Common issues I've encountered when scraping

Common issues I've found when scraping content, and how to mitigate them

Scraping web content is something I have had to do across lots of different projects and for lots of different reasons. In this article, I want to touch on some of the common issues I’ve encountered when scraping web content. Think of this as a bit of a “thar be dragons” warning if this is something you’re hoping to do soon.

Web scraping is using a script or service to visit a web page for you and grab some information. This might be because the website doesn’t provide an API, or the API doesn’t include some information you need. In Ruby I’ve written scrapers using Nokogiri to parse the data.

Ideally, web scraping is the last thing you try because it is so variable and requires both development and compute effort.

disclaimer: If you are thinking about web scraping, make sure you adhere to the website’s terms and conditions, in particular, you should pay attention to their robots.txt file and honour any rule they have for bots.

The website content changes

This is by far the most common issue I have experienced. If you are trying to access the title of a page, you might look for the content of <h1>, if for some reason the website you are scraping changes the titles to use <h2>, then your scraper will break.

The best way around this is to be as general as possible. For example if your scraper was looking for something really specific like div > div > header > h1 there is way more chance that this will change (to remove a div, for example!).

It is common to rely on class names to help find content, for example .title might be the class used to style the title. This is becoming less and less useful as more websites adopt atomic CSS and generated classes.

If you were using a cloud hosted web scraping platform, many of them have pre-made templates that they keep up to date when some of the more common web pages you may want to scrape change.

Business needs change

Sometimes it is trivial to grab one bit of information, but another bit, even if visible when browsing a website, can be much harder.

If your business needs change to suddenly need more information or the same information but presented differently, the complexity of the scraper can change and become unwieldy.
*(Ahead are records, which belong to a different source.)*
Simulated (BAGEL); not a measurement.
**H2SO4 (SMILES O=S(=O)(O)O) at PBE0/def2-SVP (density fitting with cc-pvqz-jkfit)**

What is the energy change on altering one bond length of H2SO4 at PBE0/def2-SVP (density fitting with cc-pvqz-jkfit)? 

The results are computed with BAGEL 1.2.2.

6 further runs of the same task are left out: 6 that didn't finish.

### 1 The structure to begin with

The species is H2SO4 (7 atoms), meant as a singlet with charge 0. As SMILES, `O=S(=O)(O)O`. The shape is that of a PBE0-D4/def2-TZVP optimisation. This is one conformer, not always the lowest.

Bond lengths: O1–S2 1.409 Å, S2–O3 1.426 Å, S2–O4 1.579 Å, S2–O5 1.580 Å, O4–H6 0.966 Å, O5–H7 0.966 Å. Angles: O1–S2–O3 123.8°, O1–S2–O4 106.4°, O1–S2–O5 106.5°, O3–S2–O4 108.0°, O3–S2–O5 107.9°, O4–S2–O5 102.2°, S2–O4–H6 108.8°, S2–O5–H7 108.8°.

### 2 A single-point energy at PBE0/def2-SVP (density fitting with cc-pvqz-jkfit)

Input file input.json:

Oftentimes scrapers are made in fairly hacky, “quick-win”, kind of ways, they are a means to an end. But if you put time into coding them with the same care you’d code other parts of your application it will be easier to change to suit new business needs.

Communicate early and clearly that just because it was quick to grab one thing doesn’t mean it is as quick to grab everything on a page.

You get locked out

If you followed my advice at the start of this article, you won’t run afoul of the website’s terms and conditions, but sometimes a website will block you.

If this happens, my advice is to contact the website and see if anything can be done. Don’t try and code your way around it.